Buffalo has a new city clerk after Tianna Marks was elected Tuesday by Common Council members. Marks is the city's first female African American clerk.
The choice was unanimous. Marks was deputy to Gerald Chwalinski, who just retired from the position. She thanked Council members for selecting her.
"I believe today's a great day for the City of Buffalo, not only because history was made, but to see great leaders like the Common Council encourage the development of young and women leaders to continue to develop the right people with similar attributes like themselves," Marks said.
The choice of Marks was popular with Council members who knew her from her start as an intern to former Masten representative Demone Smith, who was in the chamber for the vote. Council member Richard Fontana said he had bigger plans for Marks than city clerk.
"No doubt about it, I thought she was going to be the Council member in the Masten District when Demone left," Fontana said. "I was pushing her so hard. I'd say, 'Come on, Tianna.' I talk to her every day at lunchtime. 'Please, come on, run, run, run. We need a female on the Council.' No doubt, she would have won that election."
Council member Rasheed Wyatt said Marks is a good choice.
"She's a consummate professional," Wyatt said. "I can't say she's an up-and-coming professional. She's supersmart and she really cares about us. And we wouldn't say you're filling Jerry's shoes, like the Council member said. You are going to go in your own direction and you have your own style and I really appreciate that."
Council President Darius Pridgen said clerk is an important post.

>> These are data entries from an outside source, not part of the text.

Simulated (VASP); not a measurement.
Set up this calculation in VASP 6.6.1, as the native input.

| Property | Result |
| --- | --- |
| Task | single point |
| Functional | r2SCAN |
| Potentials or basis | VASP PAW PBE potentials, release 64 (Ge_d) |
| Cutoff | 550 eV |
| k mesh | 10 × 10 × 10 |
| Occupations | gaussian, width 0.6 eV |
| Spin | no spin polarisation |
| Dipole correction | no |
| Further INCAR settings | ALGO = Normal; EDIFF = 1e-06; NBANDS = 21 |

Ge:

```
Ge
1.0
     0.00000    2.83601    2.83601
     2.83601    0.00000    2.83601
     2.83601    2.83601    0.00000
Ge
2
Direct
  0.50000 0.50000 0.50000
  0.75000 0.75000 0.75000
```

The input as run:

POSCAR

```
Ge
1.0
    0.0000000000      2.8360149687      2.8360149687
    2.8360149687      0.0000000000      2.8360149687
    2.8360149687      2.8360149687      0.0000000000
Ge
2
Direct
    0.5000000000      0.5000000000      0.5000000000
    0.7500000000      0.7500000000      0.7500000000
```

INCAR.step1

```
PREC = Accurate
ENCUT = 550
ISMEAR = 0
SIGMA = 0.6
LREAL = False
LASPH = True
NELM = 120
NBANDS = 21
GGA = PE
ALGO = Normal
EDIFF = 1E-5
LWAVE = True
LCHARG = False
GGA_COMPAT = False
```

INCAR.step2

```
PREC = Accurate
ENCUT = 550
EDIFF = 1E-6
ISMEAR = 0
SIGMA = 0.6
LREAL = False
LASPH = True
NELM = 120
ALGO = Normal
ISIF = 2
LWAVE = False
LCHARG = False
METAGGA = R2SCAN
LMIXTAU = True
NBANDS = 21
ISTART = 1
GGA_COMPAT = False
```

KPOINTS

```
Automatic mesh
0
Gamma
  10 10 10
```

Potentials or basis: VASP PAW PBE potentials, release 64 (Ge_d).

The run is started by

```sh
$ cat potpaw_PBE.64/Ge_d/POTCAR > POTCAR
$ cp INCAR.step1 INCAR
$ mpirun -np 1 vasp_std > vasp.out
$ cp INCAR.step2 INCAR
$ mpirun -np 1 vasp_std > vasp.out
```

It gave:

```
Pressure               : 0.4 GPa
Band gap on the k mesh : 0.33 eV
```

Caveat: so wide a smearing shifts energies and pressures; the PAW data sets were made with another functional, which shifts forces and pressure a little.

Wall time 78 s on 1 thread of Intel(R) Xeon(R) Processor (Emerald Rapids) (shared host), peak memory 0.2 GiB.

"A lot of people do not realize that everything from birth to death that occurs in the City of Buffalo of the official record will carry the name of the person who is voted in," Pridgen said. "So when your children are born, it will have that name. When you get married, it will have that name. When you pass, years away from now, it will have that name as long, as that person is the city clerk."
Marks was immediately sworn in by city judge JaHarr Pridgen, daughter-in-law of the council president.